Equipment rentals in the platform economy: A rising trend
By Lucy Barnard24 May 2023
Multibillion dollar online platforms such as Uber, Lyft and Airbnb have already disrupted the hotel, car hire and taxi industries among others. Lucy Barnard finds out how with the rise of the platform economy, equipment rental firms hope to make hiring an excavator as easy as ordering a pizza on your phone.
Vincent Ranaivoson, chief transformation officer at Kiloutou, hardly stops for breath as he outlines the company's vision to bring the sort of sharing economy business model used by digital giants such as Uber and Airbnb to equipment rental.

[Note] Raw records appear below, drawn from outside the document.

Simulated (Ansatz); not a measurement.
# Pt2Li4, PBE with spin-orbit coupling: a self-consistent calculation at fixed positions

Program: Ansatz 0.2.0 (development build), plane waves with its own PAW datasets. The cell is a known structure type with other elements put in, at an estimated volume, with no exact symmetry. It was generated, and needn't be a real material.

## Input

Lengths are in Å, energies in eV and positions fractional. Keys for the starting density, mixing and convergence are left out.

Ranaivoson, a management consultant by training, whose diverse CV includes a stint running a beekeeping business in Madagascar and an on-demand gas bottle delivery service in the Ivory Coast, is in the process of launching an app which, he hopes, will enable contractors to lease bulldozers, and excavators to others as easily as they could order fast food on their phones.
Kiloutou, although a traditional rental company, is joining the growing number of companies seeking to use digital technology to modernise an industry where many rental firms still rely on phone calls and paper bookings forms to do business.
Multibillion dollar online platforms such as Uber, Lyft and Airbnb have already been a disruptive force in many industries.
They tend to use a business model where, rather than providing a direct service to customers, businesses create an online meeting place where customers can then rent or borrow goods from each other.
Kiloutou's plan, outlined by Ranaivoson, is to borrow ideas from increasingly popular car-sharing platforms.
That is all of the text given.